I’m the Reverend John Russell Stanger and I’m from Brazoria, Texas. I grew up on my family’s cattle ranch outside Brazoria. One of things I remember doing when I was about 10 was putting on my own church service in our living room. Because I had grown up going to church, my parents were both Elders in our small presbyterian church and I loved it, I loved going to church, I felt at home there, there was something about everything we sort of did at church that spoke to me.
I had a music stand as a pulpit that I put in the center of our living room and I laid out on the coffee table bibles from around our house and some hymnal and I wrote out an order of service. So we started with a call to worship, and we sang hymns, and I asked my parents to read from scripture, and then I’m sure I preached to them as a 10-year-old and they were really great at humoring me. The one thing that sticks out to me as really gay was that I had bathrobes that I wore that were my clerical vestments and I would switch between a bathrobe that was me as the pastor and one that was me as the choir director. And my dad who’s this like 6’3” rancher, I remember him saying, “Why do you keep switching bathrobes?” And my mom said, “I think he’s supposed to be different people.”

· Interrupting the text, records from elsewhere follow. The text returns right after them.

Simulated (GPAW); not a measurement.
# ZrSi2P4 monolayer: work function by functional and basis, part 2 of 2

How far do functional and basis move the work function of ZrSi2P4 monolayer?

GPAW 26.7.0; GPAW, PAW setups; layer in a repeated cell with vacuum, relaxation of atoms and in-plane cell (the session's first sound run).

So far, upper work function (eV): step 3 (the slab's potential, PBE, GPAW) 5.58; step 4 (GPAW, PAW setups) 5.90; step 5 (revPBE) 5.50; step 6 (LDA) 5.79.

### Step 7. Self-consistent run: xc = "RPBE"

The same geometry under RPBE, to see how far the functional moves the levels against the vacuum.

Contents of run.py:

But as I grew up, I grew up not knowing any out gay people at all. There were none in my life. And I clearly had this call to ministry. But I didn’t know as I started to figure out that I was probably gay, I didn’t know how to reconcile that. So I went all the way through high school and then through college, I got a BA in religion, and then ended up in Seminary still convincing myself somehow that I wasn’t gay even though I had been putting on gay church since I was 10.
And it wasn’t until being in Seminary in that first year and kind of learning that this religious tradition that I had been told doesn’t support gay people actually has all this beautiful tradition that does celebrate people who are on the margin, people who are different, and we follow this guy named Jesus who hung out with people that society rejected and that started to click for me. And I ended up coming out at the end of my first year.
And it was this really reconciling moment, but when I came out in Seminary, the Presbyterian Church USA which is my denomination would not ordain out gay people. So I decided that I would finish Seminary but I would not seek ordination because I didn’t want to subject myself to that. But then the second year, a year later, the Presbyterian Church voted to change the ruling and I immediately started seeking ordination and because of that, as of November 2013, I was the first out person in Texas to be ordained in the Presbyterian Church. I never questioned being religious. My religious identity is as important to me as my sexual identity. So the only way I could kind of keep going when I thought I couldn’t be gay and religious was to convince myself I wasn’t gay because I couldn’t convince myself I wasn’t Christian. And then in the end being Christian is what helped me be gay.
Because I didn’t know anyone gay growing up, I made a conscious decision to be publicly gay and to model that you could be gay and Christian and even gay or LGBT as a religious leader and that is something that is a good thing. So people knew I was being ordained and proud of being gay and that really annoys people who don’t understand why we’re proud to be gay.
When I realized the only form of sin isn’t having too much pride or turning your back on God but it was also to not believe in yourself and who God made you to be. That is what saved me and helped me come out was knowing that my own sin was repression and so for me to accept who I was was to be gay but also be a better Christian.
I think a lot of people believe there is one type of religious person because they’ve grown up with people who are religious and families who are religious and religious communities who are anti-LGBT so I hope those kids know that there are pastors and gay communities and churches who will embrace them fully as who they are and make it clear to them that Jesus loves them as an LGBT youth and young adult.